Technical uses need promoting
TODAY'S low-cost home computer - e.g., the Spectrum - is a sophisticated, powerful machine having the capabilities of the minicomputers of a decade ago which then cost £10,000-£15,000. Those expensive minis were properly used as tools for serious applications. So why is the £130 home computer not similarly used in the same roles?
Unfortunately they have become saddled with the image of toys.
It is clear that the potential serious user of a Spectrum, who is not interested in computing per se, is dissuaded from buying the computer, even at £130, to run one program. If it could be demonstrated that there was a library of genuinely useful programs available, low-cost computing would really begin to fulfil its promise.
I wonder whether Sir Clive has perceived this problem? It would be a pity if he rushed into bringing out a new business machine without first doing something to encourage and establish the Spectrum in the area of serious applications.
A start could be made by devoting space at all computer shows to demonstrations of serious software.
Serious application programs are, by their nature, often specialised, and the creation of individuals with expert knowledge of a particular field. Because of that, marketing can be both expensive and difficult - the intended user tends not to be a computer buff and does not buy computer magazines.
In an attempt to alleviate the problem I am preparing a software directory of genuinely useful technical programs available for the Spectrum.
The directory will be titled Spectrum Technical Software. If any of your readers would like to participate, they should write to me for a questionnaire.
G A Rooker, Beamscan
ACCORDING to the Spectrum manual, if a number is substituted for "x" in the program below a circle will be drawn. I have found that with certain numbers substituted for "x" a geometrical figure is drawn repeatedly ending in a high-resolution pattern between two circles. Good numbers to demonstrate it are 525 - which draws a triangle and rotates it - 625 and 4125.
10 PLOT 100,50: DRAW 100,100,x.
Listing script under fire
AS A NEWCOMER to home computing, having recently acquired a 48K Spectrum, may I say how interesting, informative and really helpful I have found Sinclair User?
I do not propose to join the correspondence about wasted space devoted to illustration in your program listing pages but I would like to ask why you find it necessary to publish program listings in what I can only describe as infuriating pseudo-television script. I find listings so printed difficult to read on occasions, though your magazine is certainly better than some I have seen in this respect. Surely it is possible to use a conventional and more easily legible form of type face while retaining the uniform 32 characters per line which Spectrum listings seem to require. Why not keep the television script to the place where it belongs - the television screen?
J H Sharpe
The script we use for the listings is not governed by any aesthetic qualities but by the practicalities of publishing accurate programs. The system we use is to check the program and then list it directly from the machine, thus reducing the possibility of mistakes which can creep in. The alternative would be to have the listings printed which would increase the possibility of errors.
How valuable are they?
I AM WRITING for assistance with a series of articles to illustrate how microcomputers are playing an increasingly valuable role as a low cost aid to management.

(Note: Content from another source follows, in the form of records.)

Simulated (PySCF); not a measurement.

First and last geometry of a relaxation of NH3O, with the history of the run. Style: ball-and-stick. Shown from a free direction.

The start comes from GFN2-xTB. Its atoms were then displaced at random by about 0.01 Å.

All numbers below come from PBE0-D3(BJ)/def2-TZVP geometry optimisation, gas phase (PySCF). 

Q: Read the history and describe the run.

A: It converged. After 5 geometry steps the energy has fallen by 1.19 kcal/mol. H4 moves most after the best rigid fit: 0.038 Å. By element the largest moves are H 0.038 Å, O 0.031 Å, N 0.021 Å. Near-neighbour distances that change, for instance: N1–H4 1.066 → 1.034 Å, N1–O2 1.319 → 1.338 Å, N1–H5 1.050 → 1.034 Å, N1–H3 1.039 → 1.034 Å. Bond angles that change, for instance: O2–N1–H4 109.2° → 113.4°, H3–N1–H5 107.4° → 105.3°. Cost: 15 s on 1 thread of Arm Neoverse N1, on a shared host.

Can I ask readers to write to me with their experiences of installing a micro at work, be it a ZX-81 or an IBM? What problems they have encountered in software and hardware? Did the salesperson know what they were selling? Did, and was the buyer aware of the limitations of the computer he was being offered? Was the software adequate for the task for which it was bought? If not, what difficulties were encountered?
SU should be in binder
COULD YOU tell me if a binder is available for Sinclair Users?
We are considering making binders available and will keep readers informed.
Making your ZX-81 organic
I HAVE found that you can get sound out of a 16K ZX-81 by writing in these lines: POKE USR 1,1 then press "ENTER" and you will see your screen scattered with squares, so press enter once more and you will see the screen go blank.
If you press keys on the top e.g., 1, 2, 3, low pitches of sound will be heard and if you press Q, A or Z the pitch of the sound will become higher. Therefore the ZX-81 can be used as an organ.
Standards can be improved
HAVING READ articles and typed programs from the two magazines, Sinclair User and Sinclair Programs, I can safely say that the standard of the two magazines is on the whole extremely high. Occasionally one or two articles and some programs have not been up to the usual standard.
I think the standard could be raised even further by featuring bi-monthly competitions on a certain subject, i.e., a datafile or a computer versus man game - the computer taking the place of the missing person and fulfilling certain requirements. I am sure your staff can think of certain subjects which have been neglected.
Another improvement would be to incorporate more machine code routines which can improve the speed and the graphic displays of the ZX-81. Somewhere in the computer-riddled homes of Britain there must be someone who can supply such routines.
Can anyone supply more two-player games? At the moment the majority of all games - I would say a rough estimate of 78 out of 80 games cater for a single player.
W M Juned
We are always looking for more complicated games and listings and anyone who has written something like that should send it immediately.
Aid for deaf requested
I AM retired and British. One of my granddaughters, aged 11, is profoundly deaf - 98 percent; she attends a special school and the school and the education authority do not seem to understand the potential of computers in furthering her education. She is normal and intelligent in other ways.
I understand that there are a number of suitable programs developed for this type of handicap but they do not seem to be available in the U.K.
Are there suitable programs for use with the Spectrum 48K? It is very difficult living here and trying to get information.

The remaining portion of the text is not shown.